Olmert has been able to survive the debacle in Lebanon as long as he has because he had a certain political value both to the Israeli political elite and in Washington.
Like Sharon, he has always had a hawkish attitude toward the Palestinians. It was he who, as Sharon’s spokesman, declared that Israel was prepared to assassinate former PLO Chairman Yasser Arafat. But as prime minister he was associated with the call for a settlement with the Palestinians and Israel’s neighbours, especially Syria.
This suited the interests of Washington very well. It enabled the Bush administration to give the impression that a peace process was under way. This was important for the US’s allies in Europe and in winning support for the US amongst the Arab regimes—especially in the aftermath of the Iraq invasion.
While negotiations proceeded, it was possible to continue the process of creating a greater Israel by extending Jewish settlements, building a wall to isolate the Palestinians and launching military attacks on Palestinian civilians.
Olmert has stressed that he will continue negotiations with Syria as long as he remains prime minister. This has been seen by some in the media as a prospect of peace. Writing in the Guardian, Rachel Shabi suggested that Olmert could now go “hell for leather” for an agreement with the Syrians and the Palestinians. She quoted Haaretz columnist Akiva Eldar stating, “But now he doesn’t have to worry about consolidating his power as prime minister, he has a clear interest to do it, the mandate to do it and nothing to lose.”
“For Olmert,” Shabi concludes, “success would still depend on the willingness of Labour and Kadima allies to stand by him and effectively enable him to leave a legacy that might make Israelis—and Palestinians—forgive the rest. But by this analysis, Palestinian and Syrian partners on these parallel peace tracks should race with Olmert to get final status agreements on paper in the few remaining weeks of his premiership. It’s a small, rickety and bullet-ridden window, but in a few months it might well be replaced by an impenetrable concrete wall.”

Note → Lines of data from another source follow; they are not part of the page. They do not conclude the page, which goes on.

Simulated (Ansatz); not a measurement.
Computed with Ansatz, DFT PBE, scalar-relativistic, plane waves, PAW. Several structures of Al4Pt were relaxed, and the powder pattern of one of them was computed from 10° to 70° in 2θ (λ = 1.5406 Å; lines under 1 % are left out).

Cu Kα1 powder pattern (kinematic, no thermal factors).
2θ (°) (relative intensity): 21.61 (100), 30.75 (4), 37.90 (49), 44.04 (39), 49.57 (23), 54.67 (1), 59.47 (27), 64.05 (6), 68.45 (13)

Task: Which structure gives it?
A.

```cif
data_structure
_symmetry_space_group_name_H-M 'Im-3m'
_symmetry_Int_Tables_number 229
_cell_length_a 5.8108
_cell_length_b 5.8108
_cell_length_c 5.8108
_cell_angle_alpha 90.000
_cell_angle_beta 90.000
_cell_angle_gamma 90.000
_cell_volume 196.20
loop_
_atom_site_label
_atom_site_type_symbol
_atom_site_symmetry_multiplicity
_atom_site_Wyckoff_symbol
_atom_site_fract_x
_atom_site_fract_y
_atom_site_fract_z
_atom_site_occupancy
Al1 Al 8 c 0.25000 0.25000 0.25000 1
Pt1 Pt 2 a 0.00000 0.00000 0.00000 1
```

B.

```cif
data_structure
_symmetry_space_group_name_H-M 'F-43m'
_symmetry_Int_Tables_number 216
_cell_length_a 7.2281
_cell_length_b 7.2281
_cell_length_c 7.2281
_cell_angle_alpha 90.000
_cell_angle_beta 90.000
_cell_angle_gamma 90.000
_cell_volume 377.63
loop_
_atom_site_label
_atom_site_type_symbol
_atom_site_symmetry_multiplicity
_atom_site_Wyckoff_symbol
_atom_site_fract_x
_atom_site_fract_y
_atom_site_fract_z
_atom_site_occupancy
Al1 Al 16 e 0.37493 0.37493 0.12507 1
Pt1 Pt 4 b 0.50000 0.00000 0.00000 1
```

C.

Olmert does indeed seem to be racing toward an agreement with the Syrians. According to a Maariv report on Friday, the two sides are close to a deal. Syria and Israel would end the state of war between them, establishing normal diplomatic relations. On its part Israel would demilitarize the Golan Heights, while Syria would reduce the number of its troops stationed between the Golan Heights and Damascus.
However, far from a peace move, implicit in the deal would be a Syrian agreement to end its close relationship with Iran, which Jerusalem and Washington have in their sights. Olmert made it clear to the Syrians that they had to chose between the “Iranian grip” and their partnership in the “axis of evil,” and, as he put it, rejoining the “family of nations” in pursuit of peace and “economic development.”
Syria entered into talks after Israel bombed what they claimed was a nuclear site in Syria. Reaching an agreement with Israel offers the regime of Bashar Assad the opportunity of repairing relations with the US and Europe, especially France. Assad was welcomed to President Nicolas Sarkozy’s Mediterranean Forum meeting in July.
The purpose of the talks is to detach Syria from its alliance with Iran and to isolate Iran diplomatically in advance of a possible assault by Israel with US backing, or at the very least to place maximum pressure on Tehran to accept US hegemony in the region.
There is no doubt, however, that Olmert’s resignation is indicative of and will also herald a further shift to the right in official Israeli politics.
The candidates competing to replace Olmert as leader of Kadima both have strong right-wing credentials. Foreign Minister Tzipi Livni is currently the favourite to succeed Olmert. She is presented as a candidate untainted by corruption and has called on the coalition to “restore the public’s faith in Israeli politics.” A former Mossad agent, she has stressed her role in Olmert’s security cabinet.
On the Monday before Olmert resigned Livni staged a very public row with him in the Knesset in full view of the cameras. She accused him of giving too many concessions to Syria. Her display was necessary to consolidate her position against her main rival for leadership, Transport Minister Shaul Mofaz.
Livni has led the talks with the Palestinians and favours a two-state solution to the Palestinian question. Until her public row with Olmert, she was regarded as backing his negotiations with Syria.
Mofaz, who has taken a much harder line on the Golan Heights and Jerusalem, is a former chief of staff and defence minister. He is reputed to have told West Bank army commanders in 2001 that he wanted “10 slain Palestinians” in each territorial brigade area. According to the book Boomerang by journalists Ofer Shelah and Raviv Drucker, a senior officer pointed out at the time that Mofaz’s directive would amount to 70 Palestinians being killed each day.
On Thursday Mofaz warned the US not to soften its stance towards Iran after US diplomats met with Iranian officials. He met with Vice President Dick Cheney and Secretary of State Condoleezza Rice to protest the meeting. A spokeswoman for Mofaz said that he was “voicing Israel’s strong concerns.”
In June this year Mofaz said it was “inevitable” that Israel would attack a nuclear Iran.
Essentially the competition between Livni and Mofaz is about who can present themselves as the best war leader. But whoever wins the leadership contest, they must put together another coalition. The fragile Kadima party created by Sharon by winning the backing of a section of the Labor Party may not even survive a leadership contest.
Power may pass directly into the hands of Benjamin Netanyahu, leader of Likud. He was prime minister from 1996 to 1999 and served as finance minister under Sharon. He resigned from Sharon’s government in protest over the withdrawal from Gaza. Netanyahu has called for an immediate election. It is even possible that Mofaz might attempt to form a coalition with Netanyahu in return for the defence portfolio.